Interdigitated back contact solar cell and method for producing an interdigitated back contact solar cell

Abstract

Provided are an interdigitated back contact solar cell (10,a,b,c), comprising a monocrystalline, n-doped wafer (101), a first contact area (40) which is formed by a first stack on the surface of said monocrystalline wafer (101), said first stack comprising a thin silicon oxide layer (201) and a highly n-doped polycrystalline silicon layer (301), and a second contact area (20) which is formed by a second stack on the same surface of said monocrystalline wafer (101) as said first stack, said second stack comprising a thin silicon oxide layer (202) and a highly p-doped polycrystalline silicon layer (701), wherein a p-doped monocrystalline silicon region (801) is located in a gap (30) between said first contact area (40) and said second contact area (20) and a method for producing such an interdigitated back contact solar cell (10,a,b,c).

Claims

1. Interdigitated back contact solar cell (10,a, b, c), comprising a monocrystalline, n-doped wafer (101), a first contact area (40) which is formed by a first stack on the surface of said monocrystalline wafer (101), said first stack comprising a thin silicon oxide layer (201) and a highly n-doped polycrystalline silicon layer (301), and a second contact area (20) which is formed by a second stack on the same surface of said monocrystalline wafer (101) as said first stack, said second stack comprising a thin silicon oxide layer (202) and a highly p-doped polycrystalline silicon layer (701), characterized in that a p-doped monocrystalline silicon region (801) is located in a gap (30) between said first contact area (40) and said second contact area (20).

2. Interdigitated back contact solar cell (10,a,b,c) according to claim 1, characterized in that the gap (30) is formed by a trench (112).

3. Interdigitated back contact solar cell (10,a,b,c) according to claim 2, characterized in that the height of the opposite side walls of the trench (112) is different.

4. Interdigitated back contact solar cell (10, a, b, c) according to claim 1, characterized in that the interdigitated back contact solar cell (10,a,b, c) further comprises a p-doped floating emitter (801) on the side of the wafer (101) that is opposite to the side on which the first and second contact areas (20, 40) are located.

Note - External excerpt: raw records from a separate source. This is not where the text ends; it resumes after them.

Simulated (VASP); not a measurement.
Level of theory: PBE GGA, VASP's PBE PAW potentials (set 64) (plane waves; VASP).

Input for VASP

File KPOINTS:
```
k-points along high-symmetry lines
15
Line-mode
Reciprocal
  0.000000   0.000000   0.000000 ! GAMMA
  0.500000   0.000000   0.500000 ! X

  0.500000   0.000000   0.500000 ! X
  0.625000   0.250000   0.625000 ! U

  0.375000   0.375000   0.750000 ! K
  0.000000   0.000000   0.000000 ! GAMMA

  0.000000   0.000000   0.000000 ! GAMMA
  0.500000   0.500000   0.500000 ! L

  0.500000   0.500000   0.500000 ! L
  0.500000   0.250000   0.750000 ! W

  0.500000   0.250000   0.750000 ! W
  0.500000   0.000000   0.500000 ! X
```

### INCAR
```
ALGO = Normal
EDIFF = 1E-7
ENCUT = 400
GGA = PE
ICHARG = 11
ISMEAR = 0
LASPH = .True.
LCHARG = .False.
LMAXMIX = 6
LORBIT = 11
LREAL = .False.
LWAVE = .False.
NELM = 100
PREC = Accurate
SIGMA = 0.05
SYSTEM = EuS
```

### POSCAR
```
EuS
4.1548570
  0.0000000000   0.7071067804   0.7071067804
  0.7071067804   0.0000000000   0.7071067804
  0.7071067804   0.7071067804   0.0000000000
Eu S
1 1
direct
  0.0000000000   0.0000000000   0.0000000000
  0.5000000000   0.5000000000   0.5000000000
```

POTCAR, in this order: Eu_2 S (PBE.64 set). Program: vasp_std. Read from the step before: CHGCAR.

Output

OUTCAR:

5. Interdigitated back contact solar cell (10, a, b, c) according to claim 1, characterized in that the width of the gap (30) is equal or wider than half of the widths of at least one of the first contact area (40) or the second contact area (20).

6. Method for producing an interdigitated back contact solar cell (10, a, b, c) according to claim 1, said method comprising the steps of creating a first contact area (40) which is formed by a first stack on the surface of a monocrystalline, n-doped wafer (101), said first stack comprising a thin silicon oxide layer (201) and a highly n-doped polycrystalline silicon layer (301), creating a second contact area (20) which is formed by a second stack on the same surface of said monocrystalline, n-doped wafer (101) as said first stack, said second stack comprising a thin silicon oxide layer (202) and a highly p-doped polycrystalline silicon layer (701), creating a gap (30) between the said first contact area and said second contact area, and creating a p-doped monocrystalline silicon region (801) located in the gap (30) between said first contact area (40) and said second contact area (20).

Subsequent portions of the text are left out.